I just love, love, love Wednesday. Not sure what we will get up to today, but it's Wednesday and "MY" day so nothing can wreck it, not even those grey skies over London.

Here's a couple of things I have found out in the last day or so.

Spring is about 3weeks behind over here and as a result the daffodils are not growing as fast as normal. So there are fewer of them about to buy. One company normally sells 26million...yes million in the Spring and has only brought in a million so far. Which means there will be a shortage of daffodils this Mothering Sunday. Daffodils are traditionally given to Mothers on Mothering Sunday by their children.

Mothers day is not actually it's correct title, it should be called Mothering Sunday, but the media has changed the name of it over the past decade as it is easier for them to say. Plus in America it is held in May and called Mother's Day, the media has let this creep in over here and no disrespect to America, but could we please stick to the way we have called it for the last God knows how many centuries now. While America has only had theirs for barely a Century.
Seriously it is a difference in our cultures that should be marked and people should learn.

Here's some history for you about Mothering Sunday...............

Flowers on Mothering Sunday.

Mothering Sunday is the fourth Sunday of Lent in the UK, though it falls on different days across the world. Although it's often called "Mother's Day" it has no connection with the American festival of that name. Traditionally, it was a day when children, mainly daughters, who had gone to work as domestic servants were given a day off to visit their mother and family.

History of Mothering Sunday.

Most Sundays in the year churchgoers would worship at their nearest parish or daughter church. Centuries ago it was considered important for people to return to their home or mother; church once a year. So each year in the middle of Lent, everyone would visit their mother, church, or the main church or Cathedral of the area.

Inevitably the return to the "Mother" church became an occasion for family reunions when children who were working away returned home. (It was quite common in those days for children to leave home for work once they were ten years old.) And most historians think that it was the return to the "Mother" church which led to the tradition of children, particularly those working as domestic servants, or as apprentices, being given the day off to visit their mother and family. As they walked along the country lanes, children would pick wild flowers or violets to take to church or give to their mother as a small gift.

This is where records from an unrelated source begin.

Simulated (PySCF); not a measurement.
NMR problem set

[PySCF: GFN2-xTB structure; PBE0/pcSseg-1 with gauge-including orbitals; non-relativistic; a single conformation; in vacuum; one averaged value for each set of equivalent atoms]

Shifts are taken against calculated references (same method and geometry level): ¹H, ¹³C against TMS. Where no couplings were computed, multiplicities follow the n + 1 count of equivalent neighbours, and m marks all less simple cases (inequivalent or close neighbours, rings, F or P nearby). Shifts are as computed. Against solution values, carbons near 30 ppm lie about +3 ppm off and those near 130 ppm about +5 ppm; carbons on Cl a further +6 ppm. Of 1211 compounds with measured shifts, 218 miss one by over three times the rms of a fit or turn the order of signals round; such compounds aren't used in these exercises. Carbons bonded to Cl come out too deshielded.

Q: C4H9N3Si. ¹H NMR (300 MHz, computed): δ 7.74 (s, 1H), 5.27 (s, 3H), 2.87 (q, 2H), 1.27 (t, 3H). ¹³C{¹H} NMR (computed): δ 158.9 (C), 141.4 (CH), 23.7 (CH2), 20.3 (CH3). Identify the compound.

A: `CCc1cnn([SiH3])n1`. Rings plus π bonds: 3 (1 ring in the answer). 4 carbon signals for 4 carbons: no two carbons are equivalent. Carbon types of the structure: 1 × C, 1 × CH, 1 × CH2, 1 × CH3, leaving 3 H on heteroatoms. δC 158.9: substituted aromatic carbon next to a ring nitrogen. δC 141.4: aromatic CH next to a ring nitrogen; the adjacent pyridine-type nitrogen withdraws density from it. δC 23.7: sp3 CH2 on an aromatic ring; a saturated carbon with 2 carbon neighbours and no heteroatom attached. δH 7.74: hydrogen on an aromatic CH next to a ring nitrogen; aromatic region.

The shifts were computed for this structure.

International Mother's Day.

The earliest Mother's Day celebrations can be traced back to the spring celebrations of ancient Greece in honour of Rhea, the Mother of the Gods. During the 1600's, England celebrated a day called "Mothering Sunday". Celebrated on the 4th Sunday of Lent (the 40 day period leading up to Easter).

Mothering Sunday honoured the mothers of England. During this time many of the England's poor worked as servants for the wealthy. As most jobs were located far from their homes, the servants would live at the houses of their employers. On Mothering Sunday the servants would have the day off and were encouraged to return home and spend the day with their mothers. A special cake, called the mothering cake, was often brought along to provide a festive touch.

As Christianity spread throughout Europe the celebration changed to honour the Mother Church - the spiritual power that gave them life and protected them from harm. Over time the church festival blended with the Mothering Sunday celebration . People began honouring their mothers as well as the church.

In the United States Mother's Day was first suggested in 1872 by Julia Ward Howe (who wrote the words to the Battle hymn of the Republic) as a day dedicated to peace. Ms. Howe would hold organized Mother's Day meetings in Boston, Mass ever year.

In 1907 Ana Jarvis, from Philadelphia, began a campaign to establish a national Mother's Day. Ms. Jarvis persuaded her mother's church in Grafton, West Virginia to celebrate Mother's Day on the second anniversary of her mother's death, the 2nd Sunday of May. By the next year Mother's Day was also celebrated in Philadelphia.

Ms. Jarvis and her supporters began to write to ministers, businessman, and politicians in their quest to establish a national Mother's Day. It was successful as by 1911 Mother's Day was celebrated in almost every state. President Woodrow Wilson, in 1914, made the official announcement proclaiming Mother's Day as a national holiday that was to be held each year on the 2nd Sunday of May.

So there you go a little history of how it all came about and why over this side of the pond it should be called Mothering Sunday and on the other side of the pond it is called Mother's Day. It also explains why it is held at different times.

In case you would like to make a cake for your mother I have looked around to find the traditional cake recipe and found a couple of goods ones.

RECIPE 1 this one will give even more history and a great recipe for the cake.

RECIPE 2 if you scroll down a bit on this one you will find two other recipes for a mothering cake.

By the way this cake is more commonly known as a SIMNEL cake and is more of a traditional Easter cake now. So you might know it better as that name.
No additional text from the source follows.